Johnny Carson. Christie Brinkley. Paul McCartney. These are names that evoke thoughts of greatness. They're also names that evoke memories of incredibly vicious divorces—divorces so ugly that they were front page news, destined to become the stuff of nightmares.
But just because you're going through a divorce doesn't mean that you have to wind up in the same boat as these celebrities. If you and your spouse can cooperate, negotiate, and talk with one another, you can get an uncontested divorce that will be cheaper and quicker than arguing in front of a judge.
This article will explain uncontested divorces in Montana. If you still have questions after reading this article, you should consult with an experienced family law attorney.
An uncontested divorce simply means that both spouses agree on all the key terms of the divorce, including:
If you or your spouse disagree about any of these items, your divorce will be considered "contested" and it will have to go to trial.
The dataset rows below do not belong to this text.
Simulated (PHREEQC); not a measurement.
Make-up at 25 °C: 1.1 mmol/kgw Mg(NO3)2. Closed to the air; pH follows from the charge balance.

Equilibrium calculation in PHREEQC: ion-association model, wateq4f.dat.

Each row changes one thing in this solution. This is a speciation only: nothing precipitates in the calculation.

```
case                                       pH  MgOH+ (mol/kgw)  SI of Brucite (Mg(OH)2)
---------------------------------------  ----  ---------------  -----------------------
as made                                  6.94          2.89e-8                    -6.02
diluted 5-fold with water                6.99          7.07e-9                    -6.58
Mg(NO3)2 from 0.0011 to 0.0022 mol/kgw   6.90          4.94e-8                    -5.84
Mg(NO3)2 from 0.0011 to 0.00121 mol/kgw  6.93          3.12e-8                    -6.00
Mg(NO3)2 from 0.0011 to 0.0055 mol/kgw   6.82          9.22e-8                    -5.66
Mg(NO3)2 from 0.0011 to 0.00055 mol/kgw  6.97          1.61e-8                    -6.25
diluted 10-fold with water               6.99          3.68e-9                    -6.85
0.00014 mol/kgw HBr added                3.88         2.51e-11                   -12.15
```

There are two kinds of uncontested divorce in Montana: divorce by default and joint dissolution (divorce):
The "respondent" (the spouse who was served with a petition for divorce, which is the document that starts the divorce process) declines to submit an answer or any other paperwork in response to the petition. The respondent simply stands pat, and after 20 days, the respondent is "in default."
Then the court schedules a final hearing and, as long as the petitioner's requests are fair, a judge will sign the final order. This is a common way for divorcing spouses to get an uncontested divorce, especially in cases where they can't agree in the beginning, but come to a total resolution later.
Both spouses are considered co-petitioners. They reach an agreement about all issues in the case before they begin. They prepare the petition and all divorce-related paperwork together. This process is even simpler and quicker than divorce by default.
There are a couple of preliminary rules that have to be satisfied before you can get divorced in Montana.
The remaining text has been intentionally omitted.